Pink Pistols: LGBT Gun Owners Unite in Arming Gay Community
“Ventilate?” That’s a gruesome image, I say. “There’s nothing pretty about this,” Bloovman says. “It’s morally offensive to me to shoot someone.” But, sadly, it one day may be necessary.
Tom Nelson, a 71-year-old former gun designer, joined the Pink Pistols back in 2001. One of the first members of Philadelphia’s small chapter, Nelson found the group after reading about them in the Philadelphia Gay News. “I’ve found that the majority of gay people that I’ve run into, gay guys especially, seem to be scared of guns and don’t want anything to do with them,” he says. “And here was an organization – an LGBT organization – that actually liked guns and believed in people’s right to self-defense. I was thrilled!” And as for LGBT people’s increased interest post-Orlando, he says, “I’m overwhelmed because I felt like the voice in the wilderness; finally it feels like people are paying attention.”

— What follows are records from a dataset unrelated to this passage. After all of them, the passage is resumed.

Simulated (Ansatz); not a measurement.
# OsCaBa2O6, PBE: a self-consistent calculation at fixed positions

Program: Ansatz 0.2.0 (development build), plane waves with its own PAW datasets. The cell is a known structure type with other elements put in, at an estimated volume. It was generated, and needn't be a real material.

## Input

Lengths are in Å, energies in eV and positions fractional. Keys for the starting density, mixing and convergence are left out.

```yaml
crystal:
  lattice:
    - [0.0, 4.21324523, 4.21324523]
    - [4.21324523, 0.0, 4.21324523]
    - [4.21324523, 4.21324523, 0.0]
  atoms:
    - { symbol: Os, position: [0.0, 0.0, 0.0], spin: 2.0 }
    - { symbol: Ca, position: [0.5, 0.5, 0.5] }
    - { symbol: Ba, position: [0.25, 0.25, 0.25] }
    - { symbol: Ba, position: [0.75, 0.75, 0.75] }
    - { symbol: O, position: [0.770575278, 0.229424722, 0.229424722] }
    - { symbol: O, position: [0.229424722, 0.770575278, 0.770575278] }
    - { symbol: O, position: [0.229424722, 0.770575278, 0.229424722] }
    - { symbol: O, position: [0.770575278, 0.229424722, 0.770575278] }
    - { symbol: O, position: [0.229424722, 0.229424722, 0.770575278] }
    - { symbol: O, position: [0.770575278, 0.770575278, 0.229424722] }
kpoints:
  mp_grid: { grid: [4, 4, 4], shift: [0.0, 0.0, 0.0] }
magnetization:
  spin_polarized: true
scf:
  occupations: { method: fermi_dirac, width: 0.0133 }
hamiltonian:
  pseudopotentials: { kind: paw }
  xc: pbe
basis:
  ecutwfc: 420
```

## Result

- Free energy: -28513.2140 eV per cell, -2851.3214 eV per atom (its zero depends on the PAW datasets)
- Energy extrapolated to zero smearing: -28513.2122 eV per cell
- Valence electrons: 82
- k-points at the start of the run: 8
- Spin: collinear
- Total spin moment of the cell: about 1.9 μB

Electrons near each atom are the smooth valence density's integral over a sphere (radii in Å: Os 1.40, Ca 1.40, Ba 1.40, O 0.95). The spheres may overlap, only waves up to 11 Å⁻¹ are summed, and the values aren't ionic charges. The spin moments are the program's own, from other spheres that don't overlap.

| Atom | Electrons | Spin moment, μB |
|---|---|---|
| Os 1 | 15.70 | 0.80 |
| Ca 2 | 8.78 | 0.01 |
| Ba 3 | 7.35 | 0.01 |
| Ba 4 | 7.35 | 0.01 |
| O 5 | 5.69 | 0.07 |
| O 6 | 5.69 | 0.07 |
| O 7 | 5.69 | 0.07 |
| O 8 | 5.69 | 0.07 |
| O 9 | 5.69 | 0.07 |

I ask them both about Rauch’s original comments about guns dispelling anti-gay stereotypes. Nelson readily agreed.
“Absolutely, because there is a perception that gay people are [weak],” says Nelson, a mechanical engineer. “One of my greatest sorrows in dealing with the gay community is that they’re willing to hold a candlelight vigil for people who are beaten up, stabbed, or shot, but they’re not willing to protect those people.” Vigils may help the community come together, but “it doesn’t do a damn bit of good for the guy who was shot, stabbed, or beaten.”
“There seems to be an unwillingness to admit that we need to teach people to defend themselves,” he says. “I’m sorry, but begging for mercy from someone who is attacking you is not going to solve the problem.”
And as for Bloovman, an action movie fanatic and lifetime martial artist who came out late in life, he himself was once vexed by the apparent gay-guy or gun-guy dichotomy: “This is one of the reasons why I struggled with my own sexual orientation; I was like ‘How can I be doing martial arts and shooting for 25 years and [be gay]?’
“What I’ve figured out through being honest is those things are not exclusive to one another,” he says. “Self-protection, firearms, firearm culture is for everybody.” He calls the gun rights community a “big tent.” Atlanta-based gun instructor Aaron Cowan, with whom Bloovman co-hosts a gun-themed YouTube show, Practically Tactical, tells me that while he has no qualms with LGBT folk, no culture is perfect. “Whatever someone is born to do or chooses to do is their business,” he told me via email. “I’m not going to pretend that there isn’t homophobia in the gun community, but I can’t say that there is a disproportionate amount of anti-LGBT feelings among shooters.”
Atlanta Pink Pistol member Dylan West also describes gun culture as being accepting — “I haven’t had an issue when people [at the range] have found out that I’m gay” — and Jose Morales, a Philadelphia-based NRA-certified gun instructor, agrees. “The general gun culture is a very open culture. We don’t judge people by their looks, their ethnicity or their sexual orientation. We have more in common, which is usually the desire to protect ourselves with safe and responsible gun ownership.”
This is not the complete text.